The mighty India succumbed to their lowest total at home on a rare off day in familiar conditions before Devon Conway extended New Zealand's advantage with a steely 91, steering them to 180 for three at stumps on day two of the first Test in Bengaluru on Thursday. (Highlights | More Cricket News)
Daryl Mitchell (14) and Rachin Ravindra (22) were manning the crease at stumps as Kiwis built a lead of 134 runs.
Mark Henry (5/15) and William O'Rourke (4/22) engineered a batting collapse of Adelaidean proportions, dismantling India for 46, their lowest innings total at home in Tests.
India’s day was made even gloomier later as Rishabh Pant limped out of the field after a sharply-turned ball from Ravindra Jadeja slammed on to his left knee.
The visiting batters needed to build on the phenomenal effort of the bowlers, and Conway did the job to perfection.
He first added 67 runs for the opening wicket with skipper Tom Latham (15), who fell to Kuldeep Yadav, and then 75 with Will Young for the second as New Zealand marched ahead confidently.
Conway and Young (33), who was dropped on 32 by Rohit Sharma at first slip off Jadeja, staved off India’s charges.
Conway brought up his fifty in just 54 balls with a six off Ravichandran Ashwin over the bowler’s head.
Young was more fortuitous but gave brave company to Conway before perishing to Jadeja in his attempt to sweep the left-arm spinner.

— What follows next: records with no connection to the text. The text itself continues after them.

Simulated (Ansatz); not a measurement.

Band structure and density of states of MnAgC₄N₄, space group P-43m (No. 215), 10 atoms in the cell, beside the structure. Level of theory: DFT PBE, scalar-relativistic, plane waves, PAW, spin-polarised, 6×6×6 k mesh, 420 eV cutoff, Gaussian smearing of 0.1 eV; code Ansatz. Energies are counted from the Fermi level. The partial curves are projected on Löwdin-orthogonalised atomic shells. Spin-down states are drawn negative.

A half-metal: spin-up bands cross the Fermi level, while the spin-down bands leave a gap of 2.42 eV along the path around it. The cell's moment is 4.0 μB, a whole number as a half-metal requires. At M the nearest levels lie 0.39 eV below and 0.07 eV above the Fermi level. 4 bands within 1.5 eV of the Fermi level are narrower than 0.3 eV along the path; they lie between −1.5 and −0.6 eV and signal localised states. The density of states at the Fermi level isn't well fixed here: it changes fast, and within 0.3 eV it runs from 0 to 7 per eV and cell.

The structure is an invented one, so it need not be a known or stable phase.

Conway does not possess the proverbial left-hander’s grace but he is more the industrious kind and that was precisely New Zealand’s need on a day like this.
The 33-year-old gauged the pace and bounce of the surface to a nicety, and displayed the footwork of a boxer to negate the Indian spinners.
There was a hint of double bounce on the Chinnaswamy deck, a few balls from Ravindra Jadeja and Kuldeep staying ankle high but Conway was a picture of concentration.
It was quite exceptional to play over 100 balls without even a single false shot on a pitch like this and against an accomplished set of bowlers.
That until he decided to play a needless reverse sweep against Ashwin to get bowled, and he was understandably gutted while walking away.
Much before Conway’s batting masterclass, the New Zealand pacers created their own thunder under gloomy Bengaluru skies.
The duo of Henry and O’Rourke used their high release point to generate disconcerting bounce from hard lengths, which the India batters found tough to negotiate.
However, it was Tim Southee's wobble seam and fuller length that helped New Zealand gain the first breakthrough.
Southee castled Rohit, who opted rather inexplicably to bat first in conditions which were more Christchurch than sub-continental, with a nip-backer.
Even at that point, a slip-up akin to that 36 all out in Adelaide was unimaginable.
However, that horror script from three years ago found an encore here, as India were all out shortly after lunch, comfortably beating the previous lowest of 75 they made against the West Indies at New Delhi in 1987.
Yashasvi Jaiswal, who stood a foot outside the crease to nullify swing, was all at sea against Henry in this period.
Virat Kohli (0) walked in at the rather unfamiliar No. 3 slot, but his stay was snapped after nine balls.
Latham introduced O'Rourke and the pacer immediately netted the big fish.
Kohli looked to jab a climbing delivery towards the on side but he was not in control as the ball deflected off his gloves en route to Glenn Phillips at leg gully.
Sarfaraz Khan, who came into the playing eleven after a stiff neck forced Shubman Gill to sit out, was in no mood to hang around.
On the third ball he faced, the Mumbai power-hitter tried to slap Henry over mid-off but Conway made a leap of faith to grab the ball.
At 10 for three, a lot depended on Pant (20) to bail India out of this spot of bother.
Pant, who was dropped on 7 by stumper Tom Blundell off O'Rourke, got India's first boundary of the day in the fifth ball of the 12th over, a smash through the covers off the same bowler.
But Jaiswal's patience did not pay off (13, 63 balls) as he fell to O'Rourke with Ajaz Patel completing a stunning catch at point.
The dismissals of KL Rahul and Jadeja pushed India further to the wall at 34 for six at lunch, and it all ended a few minutes into the second session.